Redis experience

January 18, 2020

Intro

Redis is an indispensable tool for many software engineering problems because it provides great primitives, it’s fast and solid. Most of the time it’s used as some sort of cache. But if you stretch it to other use cases its behavior may surprise you.

Recently we’ve tried to use it as persistent storage for a large dataset. We’ve got a lot of problems, fixed many and gained a lot of experience that I wanted to share. So here is my experience report.

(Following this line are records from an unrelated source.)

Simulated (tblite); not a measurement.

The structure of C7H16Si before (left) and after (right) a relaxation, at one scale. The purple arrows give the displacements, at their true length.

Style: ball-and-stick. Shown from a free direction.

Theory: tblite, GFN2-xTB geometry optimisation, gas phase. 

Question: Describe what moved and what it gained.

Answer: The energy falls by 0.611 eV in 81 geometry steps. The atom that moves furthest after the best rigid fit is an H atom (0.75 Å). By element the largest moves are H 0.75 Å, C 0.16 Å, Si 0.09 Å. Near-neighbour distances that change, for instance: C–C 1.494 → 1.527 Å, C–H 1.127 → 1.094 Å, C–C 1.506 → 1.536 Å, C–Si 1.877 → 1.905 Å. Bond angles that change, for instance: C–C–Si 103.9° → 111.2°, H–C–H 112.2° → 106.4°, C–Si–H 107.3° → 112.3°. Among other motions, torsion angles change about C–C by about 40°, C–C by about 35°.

Disclaimer – all of these problems arose from our use case and not because Redis is somewhat flawed. Like any piece of software it requires understanding and research before deployed in any decent production environment.

Our use case

We have a data collecting pipeline with the following requirements:

  • We need aggregated counters to calculate various metrics during data collect
  • There are more than 800 million keys where 97% of the keys hold a couple of integers
  • We need to make it available because our data pipeline is always working
  • We need to cleanup outdated entries because our dataset is changing every day
  • We want it to be persistent because loading that amount of data takes a lot of time and we really don’t like to stop our data pipeline

Cluster

Given our requirements we started to use Redis cluster from the start. We chose it over single master/replica because we couldn’t fit our 800M+ keys on a single instance and because Redis cluster provides high availability kinda out of the box (you still need to create the cluster with redis-trib.rb or redis-cli --cluster create). Also, such beefy nodes are very hard to manage – loading of the dataset would take about an hour, the snapshot would take a long time - generally, I prefer to use many small nodes with small datasets on each instead of a few huge nodes.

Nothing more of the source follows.